But the actual options aren’t “suffer” or “be bad.” The actual options are “incur the social/​time costs of buying meds” or “incur the physical/​mental costs of feeling ill.” It’s just a choice: you weigh the branches, and then you pick. Neither branch makes you “bad.” It’s ok to decide that the social/​time costs outweigh the physical/​mental costs. It’s ok to decide the opposite. Neither side is a “should.” Both sides are an option.
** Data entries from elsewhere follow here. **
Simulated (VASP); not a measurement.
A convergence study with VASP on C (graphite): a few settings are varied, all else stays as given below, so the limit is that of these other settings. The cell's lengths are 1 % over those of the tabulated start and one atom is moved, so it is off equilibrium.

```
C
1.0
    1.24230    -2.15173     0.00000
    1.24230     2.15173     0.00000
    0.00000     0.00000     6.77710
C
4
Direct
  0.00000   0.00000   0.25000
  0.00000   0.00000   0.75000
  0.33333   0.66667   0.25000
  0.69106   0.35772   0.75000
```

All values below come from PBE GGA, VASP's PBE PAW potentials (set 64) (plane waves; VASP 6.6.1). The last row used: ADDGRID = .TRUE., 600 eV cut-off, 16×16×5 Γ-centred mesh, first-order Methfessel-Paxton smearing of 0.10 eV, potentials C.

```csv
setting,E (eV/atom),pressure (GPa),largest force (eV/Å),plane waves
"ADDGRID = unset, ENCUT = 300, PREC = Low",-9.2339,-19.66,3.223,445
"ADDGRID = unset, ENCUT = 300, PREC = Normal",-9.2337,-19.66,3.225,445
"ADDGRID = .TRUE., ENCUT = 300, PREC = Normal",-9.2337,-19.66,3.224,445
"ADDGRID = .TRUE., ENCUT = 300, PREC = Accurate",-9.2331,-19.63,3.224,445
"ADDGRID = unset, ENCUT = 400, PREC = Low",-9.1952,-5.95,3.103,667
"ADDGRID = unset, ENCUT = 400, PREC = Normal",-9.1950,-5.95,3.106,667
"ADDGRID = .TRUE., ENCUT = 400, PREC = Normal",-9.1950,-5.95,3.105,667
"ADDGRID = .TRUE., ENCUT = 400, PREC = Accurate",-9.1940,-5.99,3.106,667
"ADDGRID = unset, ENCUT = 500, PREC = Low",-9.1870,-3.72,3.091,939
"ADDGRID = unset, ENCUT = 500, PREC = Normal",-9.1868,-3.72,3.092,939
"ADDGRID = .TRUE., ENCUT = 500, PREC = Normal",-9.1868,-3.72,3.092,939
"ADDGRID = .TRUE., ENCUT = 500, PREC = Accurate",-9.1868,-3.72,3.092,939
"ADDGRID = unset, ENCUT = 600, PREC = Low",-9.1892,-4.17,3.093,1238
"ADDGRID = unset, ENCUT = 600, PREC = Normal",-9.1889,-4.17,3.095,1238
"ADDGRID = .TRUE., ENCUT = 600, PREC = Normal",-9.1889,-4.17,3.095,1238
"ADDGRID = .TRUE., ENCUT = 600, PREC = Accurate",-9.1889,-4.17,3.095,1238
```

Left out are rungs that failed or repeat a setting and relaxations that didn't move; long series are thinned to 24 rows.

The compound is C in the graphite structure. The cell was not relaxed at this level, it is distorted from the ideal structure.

Or the idea of prefering to punish someone (me or another) instead of actually looking at the situation and accepting it, makes me think of tolerification:

There’s a certain type of darkness in the world that most people simply cannot to see. It’s not the abstract darkness: people will readily acknowledge that the world is broken, and explain how and why the hated out-group is responsible. And that’s exactly what I’m pointing at: upon seeing that the world is broken, people experience an impulse to explain the brokenness in a way that relieves the tension. When seeing that the world is broken, people reflexively feel a need to explain. Carol can acknowledge that there is suffering abroad, but this acknowledgement comes part and parcel with an explanation about why she bears no responsibility. Dave can acknowledge that he failed to pass the interview, but his mind automatically generates reasons why this is an acceptable state of affairs.
This is the type of darkness in the world that most people cannot see: they cannot see a world that is unacceptable. Upon noticing that the world is broken, they reflexively list reasons why it is still tolerable. Even cynicism, I think, can fill this role: I often read cynicism as an attempt to explain a world full of callous neglect and casual cruelty, in a framework that makes neglect and cruelty seem natural and expected (and therefore tolerable).
I call this reflexive response “tolerification,” and if you watch for it, you can see it everywhere.

The approach of these questions in the replacing guilt series is not exactly at the same level; most notably, I feel Nate is trying to explain why should are not “useful” and cause only harm that cannot serve for accomplishing your goals. On the other hand, I see this post as more about examining the exact mechanism underlying this error we make.

Still, I feel the connection is strong enough to encourage people to read both.

• Yes, I agree that you are focusing more on how to see the mistake in a meta-way, instead of an outside view as Nate do.

Though I don’t think your example of the distinction is exactly the right one: the idea from Nate of banning “should” or cashing out “should” would be able IMHO to unearth the underlying “I should be taking things seriously” apply the consequentialist analysis of “you will not be measured by how you felt or who you punished. You will be measured by what actually happened, as will we all” (paraphrasing). What I feel is different is that the Way provide a mean for systematically findind this underlying should and explaining it from the inside.

Nonetheless, I find both useful, and I am better for having the Curse of the Counterfactual in my mental toolbox.